I have a data file with a PDF imbedded in it. I want to be able to extract the PDF data and create a separate file with that data.
I can do it manually but I cannot seem to stumble across the correct command to allow me to do it in Progress.
Thank you
Can you please be a bit more specific on what exactly are you trying to do? How do you define embedded, are you referring to a PDF document that has 'data' in it (like customer info in header, order data in some document section and so on)?
The PDF file is simply the PDF file opened as raw data and put into the data file..
The data file lay out is like this:
Header
Data
Header
PDF Data.
Thank you for taking an interest in this...
The PDF file is simply the PDF file opened as raw data and put into the data file..
You say you can do it manually. What does that mean? From within Acrobat or Acrobat reader? Do you use copy & paste?
Yes open the data file up in an editor that does not modify the data and strip out the non PDF part of the data and save the file as a PDF.
Yes open the data file up in an editor that does not modify the data and strip out the non PDF part of the data and save the file as a PDF.
Sounds a bit odd.... But when it's basically just plain text operation (and you're on OpenEdge 10), define a LONGCHAR variable and use the COPY-LOB statement. Then you may try the INDEX and SUBSTRING kind of ABL functions to extract parts of the LONGCHAR.
Yes but now it is not just plain text. The PDF part of the data file contains control codes and such that when i tried with a Character data type it stripped out all not Characters. i tried with LongChar but Import/Put does not like LongChar.
Then COPY-LOB it into a MEMPTR and use the GET-BYTE kind of functions.
And there is my problem...i do not understand MEMPTR's....could you give me a sample?

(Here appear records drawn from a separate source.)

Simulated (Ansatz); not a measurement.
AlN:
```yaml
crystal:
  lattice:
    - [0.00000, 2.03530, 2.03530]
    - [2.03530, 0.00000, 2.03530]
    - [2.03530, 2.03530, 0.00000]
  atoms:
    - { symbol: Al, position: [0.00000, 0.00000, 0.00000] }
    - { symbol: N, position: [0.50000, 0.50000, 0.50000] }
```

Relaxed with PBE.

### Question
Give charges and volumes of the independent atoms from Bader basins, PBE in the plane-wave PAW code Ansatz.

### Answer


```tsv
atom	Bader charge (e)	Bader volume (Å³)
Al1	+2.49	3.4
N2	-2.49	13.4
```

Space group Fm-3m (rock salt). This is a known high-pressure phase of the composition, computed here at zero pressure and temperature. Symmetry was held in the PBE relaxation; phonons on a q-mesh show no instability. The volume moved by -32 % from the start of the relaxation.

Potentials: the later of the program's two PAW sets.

And there is my problem...i do not understand MEMPTR's....could you give me a sample?
Progress Documentation: Programming Interfaces, the Chapter about "Introduction to External Program
Interfaces" has some samples.
COPY-LOB is the easiest way to read a large binary file into a MEMPTR.
And don't forget to use SET-SIZE (mptr) = 0 . when you're done to free the memory (put it in the FINALLY block).
dchalom wrote:
And there is my problem...i do not understand MEMPTR's....could you give me a sample?
forget about memptr, even if you understand that being able to read data from a PDF document won't be as easy as using common string manipulation routines (index, substring, ...)
your best bet is to try to find an 'external' tool to do it, either escaping to OS command or using shared libraries (assemblies could be an option if you have the most recent OE version and are on windows)... for instance try to see what you can get from Xpdf and other tools that use it pdf2ipe (ipe is plain xml), or something that translate it to excel...
good luck
If you are using OEA, System.IO has tons of stream related classes/objects that you can use to manipulate file easily by byte.